He examines the limits of fact-checking as a response or a rebuke to those who cloud public discourse with lies.

He tells us that scientific literacy is not necessarily the answer, that it “can actually widen the gap between different political tribes on issues such as climate change — that is, well-informed liberals and well-informed conservatives are further apart in their views than liberals and conservatives who know little about the science.”

Harford goes on to outline a paper “Scientific Curiosity and Political Information Processing” by Dan Kahan, Asheley Landrum, Katie Carpenter, Laura Helft and Kathleen Hall Jamieson.

Those authors argue that it is worth exploring further whether a person’s curiosity about science can counteract our tendency to view the world through the lens of political bias.

Their initial findings prompt them to explore whether

individuals who have an appetite to be surprised by scientific information—who find it pleasurable to discover that the world does not work as they expected—do not turn this feature of their personality off when they engage political information but rather indulge it in that setting as well, exposing themselves more readily to information that defies their expectations about facts on contested issues. The result is that these citizens, unlike their less curious counterparts, react more open mindedly and respond more uniformly across the political spectrum to the best available evidence.

As Harford puts it, “Curiosity is the seed from which sensible democratic decisions can grow. It seems to be one of the only cures for politically motivated reasoning but it’s also, into the bargain, the cure for a society where most people just don’t pay attention to the news because they find it boring or confusing.”

All of this is great news for those of us working at the odd intersection of knowledge and culture, where communities meet institutions like galleries, museums, libraries, universities, and healthcare providers.

I’ve been worrying for a while now, even with events as warm and cuddly as the annual Fun Palace celebrations of art and science, about the times we choose to take scientific claims on faith.

I worry too about what part libraries have to play in the battle against fake news and egregiously false claims in the media. Is the library a trusted dispenser of facts and information? A repository of the truth? Or, rather, a safe place for you to indulge your curiosity, to wander as you see fit through all the contested claims and different visions of human knowledge and culture?

Harford’s take on that research paper returns us to the notion of each individual’s curiosity and exploration as the basis of scientific endeavour and the quest for truth. It returns us not to blind faith in science or reliance on fact checkers, but a sense that we must always actively challenge and revise our beliefs.
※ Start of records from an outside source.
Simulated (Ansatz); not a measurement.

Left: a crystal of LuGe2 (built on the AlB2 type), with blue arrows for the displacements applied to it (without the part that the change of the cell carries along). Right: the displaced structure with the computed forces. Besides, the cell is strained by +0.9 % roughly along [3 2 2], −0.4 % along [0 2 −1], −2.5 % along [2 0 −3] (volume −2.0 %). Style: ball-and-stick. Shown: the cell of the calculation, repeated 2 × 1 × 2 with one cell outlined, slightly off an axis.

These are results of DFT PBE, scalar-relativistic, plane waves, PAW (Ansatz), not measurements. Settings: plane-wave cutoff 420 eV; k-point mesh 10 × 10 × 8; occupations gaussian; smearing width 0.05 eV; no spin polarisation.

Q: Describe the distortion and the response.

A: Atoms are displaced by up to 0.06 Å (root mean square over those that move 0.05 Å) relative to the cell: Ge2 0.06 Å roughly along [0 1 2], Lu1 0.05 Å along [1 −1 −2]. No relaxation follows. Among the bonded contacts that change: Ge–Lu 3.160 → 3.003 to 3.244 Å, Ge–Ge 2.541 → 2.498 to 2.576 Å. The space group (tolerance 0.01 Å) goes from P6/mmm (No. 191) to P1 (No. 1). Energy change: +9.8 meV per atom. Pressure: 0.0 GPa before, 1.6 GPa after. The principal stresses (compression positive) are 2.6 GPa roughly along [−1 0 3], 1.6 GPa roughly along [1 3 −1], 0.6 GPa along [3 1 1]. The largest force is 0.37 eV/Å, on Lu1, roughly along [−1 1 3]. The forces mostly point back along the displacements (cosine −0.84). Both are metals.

It reminds me why, in the last few years, we’ve allowed kids to sketch time-travelling creepy crawlies from a steampunk world to encourage scientific observation; why we spent last week in the Aussie town of Bundaberg to help rural writers speculate  about the future of society; why we’ve been training health professionals using far-fetched and fantastic case studies like the Immortal Sock Monkey. It’s because these activities each became a matter of curiosity and wonder, rather than a mere transfer of facts from a person in authority. Curiosity and wonder might just be the best antiseptic for the spread of fake news.

If the formal research into scientific curiosity proves fruitful, it could guide and nuance our attempts to encourage  a world where people are free to learn, explore, create, and play as they wish to, not just in accordance with curriculums and constraints.

It wouldn’t just be about science, either. For isn’t art, too, a matter of curiosity about materials, expression, and representation? And don’t those of us who find ourselves on colonised lands need, as Columbia anthropologist Beth Povinelli has been arguing, to become more curious, too, about Indigenous ways of knowing and understanding the world?

This is a difficult moment for those of us who value the truth in public life and wish to push back against those who maliciously sow doubt and deliberate misinformation. But Tim Harford’s article reminds us that there are ways forward for those of us unwilling to embrace a post-truth world  – and that, wonderfully, those ways might even be incredibly exciting, incredibly adventurous, and incredibly good fun.